Greenland is beginning to succumb to amplifying climate feedbacks. In short, what this means, is rising seas and the loss of one of Earth’s key cooling mechanisms.
According to polar researchers, Greenland is poised to break melt records again this year and is fast approaching a dangerous ‘tipping point’ after which the ice sheet will go into rapid decline. These research findings not only show record melt, but also a rapid reduction in the reflectivity of the ice sheet. Loss of reflectivity is critical because the primary reason the ice sheet remains cool is due to its ability to reflect solar radiation. Now, a surface covered with melt lakes and soot is absorbing more of the sun’s light and heat, heralding the beginning of rapid melt.
The primary driver of the Greenland melt, however, is human greenhouse gas emissions. Just this year, some places in the Arctic measured CO2 at records of over 400 ppm. Average CO2 worldwide is currently near 397 ppm. This is well above the safe range recommended by scientists at 350 ppm.
In the geologic past, when CO2 has reached 400 ppm, sea levels have tended to rise anywhere from 15 to 75 feet. Substantial melt in Greenland could contribute massive volumes of water to the world’s oceans, speeding sea level rise as CO2 heats the world. Such an event would likely make current scientific estimates of 1-4 feet of sea level rise by the end of this century seem extremely conservative, especially considering the fact that the same scientists expect CO2 to measure between 600 and 900 ppm CO2 and up to 11 degrees Fahrenheit additional warming by the end of this century.

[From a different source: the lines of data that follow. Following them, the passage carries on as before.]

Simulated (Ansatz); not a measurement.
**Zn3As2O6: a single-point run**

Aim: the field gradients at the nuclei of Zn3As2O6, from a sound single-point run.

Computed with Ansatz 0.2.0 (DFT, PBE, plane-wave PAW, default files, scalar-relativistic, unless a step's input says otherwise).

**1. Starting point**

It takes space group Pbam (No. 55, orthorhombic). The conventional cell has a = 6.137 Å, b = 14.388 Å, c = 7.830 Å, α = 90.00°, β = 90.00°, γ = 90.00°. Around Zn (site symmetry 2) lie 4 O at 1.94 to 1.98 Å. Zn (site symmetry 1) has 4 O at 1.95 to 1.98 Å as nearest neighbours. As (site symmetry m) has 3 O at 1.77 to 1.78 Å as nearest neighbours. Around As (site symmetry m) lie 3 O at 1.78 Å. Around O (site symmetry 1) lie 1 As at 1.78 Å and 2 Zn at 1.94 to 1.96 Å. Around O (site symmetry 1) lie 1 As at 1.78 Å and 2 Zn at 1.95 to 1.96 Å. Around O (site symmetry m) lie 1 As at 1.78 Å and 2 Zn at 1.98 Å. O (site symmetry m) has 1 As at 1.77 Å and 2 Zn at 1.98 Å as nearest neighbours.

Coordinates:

It is important to note that there is no record of CO2 rise occurring at such a rapid pace in all the Earth’s history. Similar increases in CO2 have tended to occur over the course of a thousand years or more. The current rapid increase in CO2 caused by human greenhouse gas emissions is an order of magnitude faster and, therefore, much more dangerous. Both the oceans and the climate system have little or no time to respond to this rapid forcing. With such an unprecedented increase of such powerful, heat-trapping, gasses we should expect rapid, violent, and unpredictable changes to the world’s climate, oceans, weather, and glaciers.